Emma McKeon and Kyle Chalmers To Accept Wild Card Nominations For Birmingham Commonwealth Games
Emma McKeon and Kyle Chalmers To Accept Wild Card Nominations For Birmingham Commonwealth Games
In a major shift in Australian National Swim Team selection policy Olympic gold medallists Emma McKeon and Kyle Chalmers will accept “wild card” nominations onto this year’s Commonwealth Games in Birmingham.
Swimming Australia has written into its policy that Tokyo Olympic medallists would be given an opportunity to swim at the Games without contesting next month’s Selection Trials in Adelaide.
The Trials for the World Championships and Commonwealth Games will be contested at the SA Aquatic and Leisure Centre from May 18-22. The World Championships will be held in Budapest from June 18 to July 3 with the Birmingham Commonwealth Games from July 28 to August 8.

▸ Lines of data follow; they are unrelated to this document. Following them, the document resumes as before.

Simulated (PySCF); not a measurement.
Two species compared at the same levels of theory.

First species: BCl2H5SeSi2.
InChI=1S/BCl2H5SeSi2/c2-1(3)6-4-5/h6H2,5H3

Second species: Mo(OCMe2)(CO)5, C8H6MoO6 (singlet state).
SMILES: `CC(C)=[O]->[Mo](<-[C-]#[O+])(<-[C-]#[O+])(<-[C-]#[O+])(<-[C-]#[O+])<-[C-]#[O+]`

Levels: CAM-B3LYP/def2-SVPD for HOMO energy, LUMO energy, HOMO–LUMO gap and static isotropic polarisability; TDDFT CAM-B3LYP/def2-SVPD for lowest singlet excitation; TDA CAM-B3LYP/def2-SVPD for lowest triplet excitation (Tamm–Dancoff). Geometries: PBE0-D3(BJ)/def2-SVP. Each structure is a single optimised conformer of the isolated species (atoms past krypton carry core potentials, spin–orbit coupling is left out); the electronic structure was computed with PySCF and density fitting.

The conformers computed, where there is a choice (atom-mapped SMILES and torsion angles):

While McKeon and Chalmers won’t swim the Trials, their fellow Olympic medallists from Tokyo, Kaylee McKeown, Ariarne Titmus, and Zac Stubblety Cook will all contest the meet while Jack McLoughlin is also expected to swim.
But Titmus will not swim World Championships while McKeown, Stubblety-Cook and McLoughlin will be available for both meets.
Australian National Head Coach Rohan Taylor has confirmed the change to Swimming World, saying: “In our criteria we have written in that Olympic medallists will have the opportunity and be invited to be nominated for their events at the Commonwealth Games.
“Emma will not swim the Trials so she will not swim at the World Championships but she will swim at the Commonwealth Games.
“Ariarne will swim the Trials but she won’t go to Worlds. She will target the Commonwealth Games.
“Our World Championship team will see a group of females that will be looking at an opportunity to make their mark and to test the depth. We will be tested on our depth, which will be good.
“And Kyle won’t be doing Trials at this point and he will be looking to join the team for Commonwealth Games so Kyle has a spot on the team, (leaving two spots available in the 100m freestyle in Birmingham).
“Medallists will have a spot on the team in the events where they won individual medals in Tokyo.”
McKeon won gold in the 50 and 100m freestyle and bronze in the 100m butterfly, while Chalmers won silver in the 100m freestyle – so there will only be two available spots on those events for Commonwealth Games nomination.
The policy shift is a reward for those individual medallists from Tokyo in a particularly busy year and a year thrown into disarray when the Fukuoka World Championships were replaced late by Budapest.
Australia has been steadfast in its National Team Selection Policy, particularly when former head coach, the late Don Talbot took over the Australian team for his final stint in 1989 – with a “no Trials no swim policy.”
And that policy has remained in stone through the Leigh Nugent, Alan Thompson and Jacco Verhaeren reigns – but with a shift in policy always on the drawing board to match the competition season.
The pathway through to Paris has begun and Taylor wants his best possible team for 2024.
Budapest will see the Dolphins without Cate Campbell and Bronte Campbell, Emily Seebohm and now Emma McKeon and Kyle Chalmers – with the Campbell girls and Seebohm taking 2022 off.
McKeon is now back in full training under coach Michael Bohl on the Gold Coast, after enjoying a well deserved break from the pool post her record breaking medal haul in Tokyo, to ensure she can be refreshed for her third Commonwealth Games as she sets her sights on Paris 2024.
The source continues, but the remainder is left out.